For the past few days my right hon. Friend the Minister for the Arts has been at the UNESCO conference in Mexico City and has delivered there an interesting and thoughtful speech, as one would expect of him. In his absence I have had the pleasure of taking the Ruritanian title, temporarily, of Deputy Minister for the Arts. It has allowed me to escape for a moment from the acerbity of the academic debates in which I am normally involved into the more friendly debates—although occasionally acerbity creeps in—of the arts lobby. I have had the pleasure of being briefed by officials and learning about new issues.
The two museums on which I have had the pleasure of delivering short speeches to the House—the Bethnal Green museum and the theatre museum—are rather different cases, although we are discussing them both because of the same report, the Rayner study, done by Mr. Burrett. The issues are different. Both theatres have their strength and both have a strong case to be made in favour of them.
My hon. Friend the Member for Welwyn and Hatfield (Mr. Murphy) has heard me make some of these remarks 1446 before, because he is always here when these matters are discussed. I assure the House that my right hon. Friend is a doughty champion of his Department. Those of us in the rest of the Department watch with awe the skill with which he defends his budget. As he is far enough away to be unable to stop me paying him a tribute, I can say that he is not a man given to much self-advertisement, but he has been, and is being, an extremely effective Minister for the Arts. We do well to pay tribute to him.
I very much agree with what my hon. Friend the Member for Arundel said about plurality of funding. I am sure that this is the way forward. It is the way forward in wider aspects of the Department's budget. Universities and all the other great institutions that serve the public should look carefully at the extent to which they need to use that awesome power of the State to compel those who do not use a service to finance it on behalf of those who do. It is a power that must be used from time to time. Without it there would be no State services of any kind. But it is right always to look with a careful and sceptical eye at the use of the State's power to tax and provide the money on a compulsory basis.
Therefore, it was in order for Sir Derek Rayner to put in hand a report to look at the relative merits of different kinds of funding in the museum world. Where there is a chance to bring in funds that come voluntarily, without the big stick of the Inland Revenue behind them, it is right to bring them in. One of the most attractive aspects of the theatre museum is the extent to which private donors have already, to a significant and valuable extent, backed the project in the value of the great collections that have already been given.
My hon. Friend is not so far away as my right hon. Friend, but he is none the less unable to stop me from paying tribute to him for what he said about his own potential donation. My hon. Friend is a serious contributor and historian in these areas. One sometimes feels that it is the privilege of another place always to be able to find a particular expert in a debate. It can always find a former chairman of the Atomic Energy Authority or a former ambassador to Washington. On this occasion our House has managed to find a distinguished theatrical historian to contribute to the debate. I hope that my hon. Friend will not be embarrassed if I thank him for what he has said about his own intentions with regard to the Buchanan archive.

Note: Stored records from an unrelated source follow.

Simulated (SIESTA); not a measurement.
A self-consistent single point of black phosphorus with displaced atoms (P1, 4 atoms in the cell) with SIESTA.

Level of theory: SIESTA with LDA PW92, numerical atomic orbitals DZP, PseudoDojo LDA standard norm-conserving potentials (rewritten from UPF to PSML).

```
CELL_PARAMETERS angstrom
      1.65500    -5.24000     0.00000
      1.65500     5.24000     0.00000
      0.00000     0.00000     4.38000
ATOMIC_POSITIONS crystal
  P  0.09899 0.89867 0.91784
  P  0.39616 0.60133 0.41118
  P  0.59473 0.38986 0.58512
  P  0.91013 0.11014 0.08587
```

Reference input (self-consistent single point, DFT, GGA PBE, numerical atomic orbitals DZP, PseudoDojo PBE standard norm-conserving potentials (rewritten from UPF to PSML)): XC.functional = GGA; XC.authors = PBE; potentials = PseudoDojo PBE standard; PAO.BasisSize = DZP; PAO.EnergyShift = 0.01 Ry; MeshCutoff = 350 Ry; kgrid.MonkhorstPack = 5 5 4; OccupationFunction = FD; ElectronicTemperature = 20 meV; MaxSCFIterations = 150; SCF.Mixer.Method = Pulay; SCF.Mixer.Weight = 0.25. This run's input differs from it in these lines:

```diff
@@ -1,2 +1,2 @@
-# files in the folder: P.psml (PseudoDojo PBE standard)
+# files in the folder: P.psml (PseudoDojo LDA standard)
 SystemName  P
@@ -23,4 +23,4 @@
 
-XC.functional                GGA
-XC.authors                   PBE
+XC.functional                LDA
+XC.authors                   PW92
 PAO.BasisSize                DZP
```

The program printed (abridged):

The decisions are not finally made. Even if they were, my hon. Friend would not expect me to steal my right hon. Friend's credit and thunder if they were to be made in the way that my hon. Friend wanted. Nor, of course, would he expect me to divert from my right hon. Friend the opprobrium of the House and the Standard if the decision were to go the other way.
The types of argument that have been made are those that carry great weight with Ministers and officials. The pressure on resources is great. I was especially glad not to hear the argument that runs "Oh, £4.3 million is only a small sum as compared with overall Government expenditure." That argument always weakens the case for additional spending. There are many people in Carey Street who earn £10,000 a year and who say that £500 is a small sum. That is a good way to go bankrupt.
All the sums that we, as custodians of the public purse, take from taxpayers must be cared for. In my sort of money, £4.7 million is a lot. Perhaps that is true for my hon. Friend the Member for Basingstoke (Mr. Mitchell). 1447 I could easily spend £4.3 million on several projects in universities. It is not a trivial sum. Nevertheless, I was glad not to hear that the £4.3 million was regarded as so small as to be containable within the margin of error. All such sums of money must be guarded carefully.
Nevertheless, in terms of the value of the collection and of the opportunities that genuinely exist—the signs are that they genuinely exist—for firm sponsorship in the future or commercial involvement, the sums are not so great as to rule the project completely out of court. I am not wasting the time of the House by saying that matters are being considered when that is not true. It is not closed. It is not a case of "I have to say … " If we were discussing a project costing £50 million we should almost certainly have to say "Not now, not in the present climate". The matter is not yet settled, but it is a fine judgment.
We have received many letters, petitions and representations from distinguished actors from a programme that we do not refer to in Whitehall as it infuriates our advisers—we watch it, of course. It is clear that many people in the theatre and elsewhere have a keen interest in the matter.
My personal criticism of the report would be that I was a little surprised at the remarks about the lesser opportunities for research in this area. Although I am not a professional like my hon. Friend, I spent a good part of my misspent youth studying the origins of Greek tragedy and the relations of the dithyramb to Sophocles' early choruses. The idea that there was no opportunity for research into the history and origins of theatre therefore struck me as surprising.
The counter-case was well put in The Times Literary Supplement which correctly said that an ephemeral art such as ballet or theatre is traceable only by what is left 1448 behind—props, pictures, notices and, in modern times, photographs—and the reconstruction of its history depends upon a wide range of different types of material and objects in a way that research into a written art form such as poetry does not.
I am sure that there is room for serious scholarship in this, one of Britain's strongest cultural traditions. Without being unduly nationalistic, I have seen in one paper the claim that London is the centre of the performing arts. That may be a slight overestimate. The inhabitants of Milan might have something to say about opera, those of us who were lucky enough to see the Paris ballet this week may suspect that the inhabitants of Paris could make claims in that respect, and people in Berlin might be able to talk about orchestras. Nevertheless, in the theatre, at any rate, for very many years—and in modern times also the ballet—we have been pre-eminent and the strength of that case will not be missed when Ministers take their decision.
I am therefore grateful to my hon. Friend the Member for Arundel and to my other hon. Friends who are here to support him in the debate. The decision will be reached in the not too distant future. The campaigns that have been waged have educated many people in the importance of this project. We all hope—I know that my right hon. Friend does—that the contraints of money can be overcome. One advantage of the campaigns will be to make the project a household name before it starts, which will no doubt greatly improve attendances. As I have said, the difficulties are real because constraints on resources are currently so great, but we hope that they will be overcome. The sympathetic and persuasive way in which my hon. Friend has put the case today must help the case of the theatre museum.
§ Question put and agreed to.
§ Adjourned accordingly at twenty minutes to Nine o'clock am.